According to NASA, Mount Erebus is situated above a thin layer of crust, facilitating the ascent of molten rock from Earth’s interior. The volcano regularly emits gas and steam, occasionally ejects rock (bombs) during strombolian eruptions, and has housed at least one lava lake within its caldera since 1972. Mount Erebus is believed to be the southernmost active volcano globally.

Conor Bacon from the Lamont-Doherty Earth Observatory at Columbia University in New York states that Erebus has been erupting continuously since at least 1972. He highlights the volcano’s renowned “lava lake” at one of its summit craters, where molten material is visibly present at the surface. Bacon explains that such lava lakes are rare, requiring specific conditions to prevent the surface from freezing over.

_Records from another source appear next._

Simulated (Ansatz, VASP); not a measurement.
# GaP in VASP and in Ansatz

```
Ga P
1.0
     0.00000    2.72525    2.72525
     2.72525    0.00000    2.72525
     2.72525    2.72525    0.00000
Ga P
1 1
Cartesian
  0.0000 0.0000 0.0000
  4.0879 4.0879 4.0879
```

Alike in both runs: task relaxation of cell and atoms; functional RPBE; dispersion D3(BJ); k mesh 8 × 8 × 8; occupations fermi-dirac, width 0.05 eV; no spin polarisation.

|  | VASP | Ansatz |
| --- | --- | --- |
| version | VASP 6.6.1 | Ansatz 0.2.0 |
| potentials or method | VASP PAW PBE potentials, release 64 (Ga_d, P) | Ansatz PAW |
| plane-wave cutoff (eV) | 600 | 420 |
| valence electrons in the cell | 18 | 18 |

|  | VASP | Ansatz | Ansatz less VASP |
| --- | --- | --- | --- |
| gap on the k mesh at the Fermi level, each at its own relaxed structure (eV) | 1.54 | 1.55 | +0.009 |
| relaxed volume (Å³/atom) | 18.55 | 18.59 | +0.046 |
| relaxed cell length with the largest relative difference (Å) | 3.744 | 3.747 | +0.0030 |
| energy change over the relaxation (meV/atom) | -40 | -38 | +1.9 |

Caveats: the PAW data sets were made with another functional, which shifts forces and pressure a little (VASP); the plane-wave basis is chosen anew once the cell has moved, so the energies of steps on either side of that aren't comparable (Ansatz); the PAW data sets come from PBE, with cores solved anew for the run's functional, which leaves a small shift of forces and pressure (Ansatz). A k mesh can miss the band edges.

Despite its scientific significance, researching Mount Erebus poses challenges due to its geographic isolation. On the other hand, the Deception Island Antarctic Specially Managed Area, responsible for monitoring volcanic activity on the island, reports that Deception Island is the caldera of an active volcano that last erupted in 1970. Bacon mentions that both Mount Erebus and Deception Island have limited permanent monitoring instruments, primarily consisting of seismometers to detect volcanic unrest-related seismic activity. He notes the logistical challenges involved in deploying extensive instrument networks for specific studies due to the harsh conditions and long polar nights in Antarctica.